Why Twins Are Awesome

It seems that there have been more than a few posts on this blog about how much having two babies at once really sucks.  It's exhausting and back-breaking.  It's chaotic and stressful.  It's stinky and sticky and downright dirty business. 

But it is also wonderful. 

Yesterday morning, I heard the babies chattering in their room.  It was 7:30 a.m. and they had slept much later than usual.  I went in to get them only to find them blowing kisses to each other across the room.  It was beyond adorable.  As I scooped them up and wrestled them into my arms, Ellie's nose rubbed against Jude's neck and they dissolved into the amazing little giggles that only babies get.  I realized in this moment, as I was completely enamoured with my Turtles, that I would not be experiencing any of this if I had had just one baby. 

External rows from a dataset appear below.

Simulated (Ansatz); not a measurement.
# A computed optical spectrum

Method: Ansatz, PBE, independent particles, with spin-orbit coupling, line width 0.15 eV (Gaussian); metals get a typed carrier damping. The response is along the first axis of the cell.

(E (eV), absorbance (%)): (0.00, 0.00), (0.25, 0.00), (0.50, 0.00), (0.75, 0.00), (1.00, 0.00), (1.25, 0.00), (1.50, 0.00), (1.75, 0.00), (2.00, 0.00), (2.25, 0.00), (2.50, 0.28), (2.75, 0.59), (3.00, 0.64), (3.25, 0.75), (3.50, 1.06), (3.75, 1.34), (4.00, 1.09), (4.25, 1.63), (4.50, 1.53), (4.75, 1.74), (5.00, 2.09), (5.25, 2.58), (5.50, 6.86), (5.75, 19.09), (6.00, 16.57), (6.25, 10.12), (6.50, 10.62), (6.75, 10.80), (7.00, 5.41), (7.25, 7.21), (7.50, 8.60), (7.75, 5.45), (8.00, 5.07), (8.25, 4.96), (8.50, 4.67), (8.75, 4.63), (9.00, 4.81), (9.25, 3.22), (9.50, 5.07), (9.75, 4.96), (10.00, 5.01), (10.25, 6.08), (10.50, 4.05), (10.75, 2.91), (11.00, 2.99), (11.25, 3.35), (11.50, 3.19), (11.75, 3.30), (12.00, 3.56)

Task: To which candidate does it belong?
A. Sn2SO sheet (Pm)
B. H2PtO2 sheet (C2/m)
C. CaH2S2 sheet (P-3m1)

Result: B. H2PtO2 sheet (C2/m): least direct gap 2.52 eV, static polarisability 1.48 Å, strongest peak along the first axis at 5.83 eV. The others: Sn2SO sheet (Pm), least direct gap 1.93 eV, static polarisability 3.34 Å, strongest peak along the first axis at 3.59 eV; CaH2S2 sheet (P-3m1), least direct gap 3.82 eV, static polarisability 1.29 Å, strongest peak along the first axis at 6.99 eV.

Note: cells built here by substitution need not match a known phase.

And I just would not trade all the heartache and stress and bad behavior that come with twins and an older child, for anything.  ANYTHING. 

At fifteen months, these Turtles are full of mischief and personality.  They also seem deeply bonded in a way that I will likely never understand.  When Ellie cut her finger and my husband was trying to restrain her to stop the blood, Jude did not leave her side.  When they get off their synchronized sleep schedule, no amount of exhaustion will allow one baby to fall asleep unless her sister is in the room too.  Similarly, if Jude wakes up before Ellie and I remove her from  the bedroom, Ellie wakes up almost immediately.  It is like somehow, in her deep sleep, she senses that her sister is no longer there.  The same is true for Jude.  They play together and they feed each other and they hold hands while they nurse.  They even simultaneously throw the stuffed birds out of their crib if I did not give each baby her correct toy.

Of course, there is the joy that this age brings no matter how many babies you have at one time.  When the babies see me getting dressed in the morning the sight of a bare breast will send them into panting fits while they bounce on their knees squeezing their tiny fists together to show the sign for "milk." Or those wonderful, but tentative, first steps and the excitement of discovering that they are doing something they have never done before.  Then, of course, there is the delightful sound of a wooden spoon on the lid of a pot.  These are new adventures for us and they are happy ones.



Tennis, anyone?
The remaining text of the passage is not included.